Hi James, thanks for email and sharing your observations!
Greetings all, and I hope this little observation helps improve things somehow.
I did not expect this result, but there it is. My MolProbity score goes from 0.7 to 1.9 after a run of phenix.geometry_minimization
I started with an AMBER-minimized model (based on 1aho), and that got me my best MolProbity score so far (0.7). But, even with hydrogens and waters removed the geometry_minimization run increases the clashscore from 0 to 3.1 and Ramachandran favored drops from 98% to 88% with one residue reaching the outlier level.
It is not a secret that 'standard geometry restraints' used in Phenix and alike (read Refmac, etc) are very simplistic. They are not aware of main chain preferential conformations (Ramachandran plot), favorable side chain rotamer conformations. They don't even have any electrostatic/attraction terms -- only anti-bumping repulsion! Standard geometry restraints won't like any NCI (non-covalent interaction) and likely will make interacting atoms break apart rather than stay close together interacting. With this in mind any high quality (high-resolution) atomic model or the one optimized using sufficiently high-level QM is going to have a more realistic geometry than the result of geometry regularization against very simplistic restraints target. An example: https://journals.iucr.org/d/issues/2020/12/00/lp5048/lp5048.pdf and previous papers on the topic.

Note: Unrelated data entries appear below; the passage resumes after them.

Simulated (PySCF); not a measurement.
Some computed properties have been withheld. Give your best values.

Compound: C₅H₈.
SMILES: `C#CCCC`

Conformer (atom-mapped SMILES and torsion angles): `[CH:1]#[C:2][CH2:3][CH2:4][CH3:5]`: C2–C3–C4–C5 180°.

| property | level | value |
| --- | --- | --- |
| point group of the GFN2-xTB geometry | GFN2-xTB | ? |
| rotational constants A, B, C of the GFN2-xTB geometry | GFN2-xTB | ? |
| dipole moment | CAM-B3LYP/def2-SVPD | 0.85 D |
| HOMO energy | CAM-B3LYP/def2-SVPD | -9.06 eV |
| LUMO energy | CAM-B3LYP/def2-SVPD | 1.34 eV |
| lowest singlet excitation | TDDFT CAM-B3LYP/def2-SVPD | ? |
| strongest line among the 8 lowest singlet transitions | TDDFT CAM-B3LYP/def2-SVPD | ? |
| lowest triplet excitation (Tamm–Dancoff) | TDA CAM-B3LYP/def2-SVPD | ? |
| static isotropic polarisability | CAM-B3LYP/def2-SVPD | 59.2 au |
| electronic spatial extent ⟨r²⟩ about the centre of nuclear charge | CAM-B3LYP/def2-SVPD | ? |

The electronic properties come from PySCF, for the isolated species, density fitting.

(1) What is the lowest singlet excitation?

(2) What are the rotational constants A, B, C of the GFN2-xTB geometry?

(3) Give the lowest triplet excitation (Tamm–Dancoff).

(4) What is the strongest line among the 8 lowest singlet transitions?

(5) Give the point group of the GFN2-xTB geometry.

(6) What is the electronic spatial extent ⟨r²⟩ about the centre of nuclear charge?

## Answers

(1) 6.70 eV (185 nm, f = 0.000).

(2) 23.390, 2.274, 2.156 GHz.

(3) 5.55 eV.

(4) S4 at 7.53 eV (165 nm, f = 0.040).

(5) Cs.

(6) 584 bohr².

Just for comparison, with refmac5 in "refi type ideal" mode I see the MolProbity rise to 1.13, but Clashscore remains zero, some Ramas go from favored to allowed, but none rise to the level of outliers.
I believe this is because of the nature of minimizer used. Refmac uses 2nd derivative based one, which in a nutshell means it can move the model much less (just a bit in vicinity of a local minimum) than any program that uses gradients only (like Phenix).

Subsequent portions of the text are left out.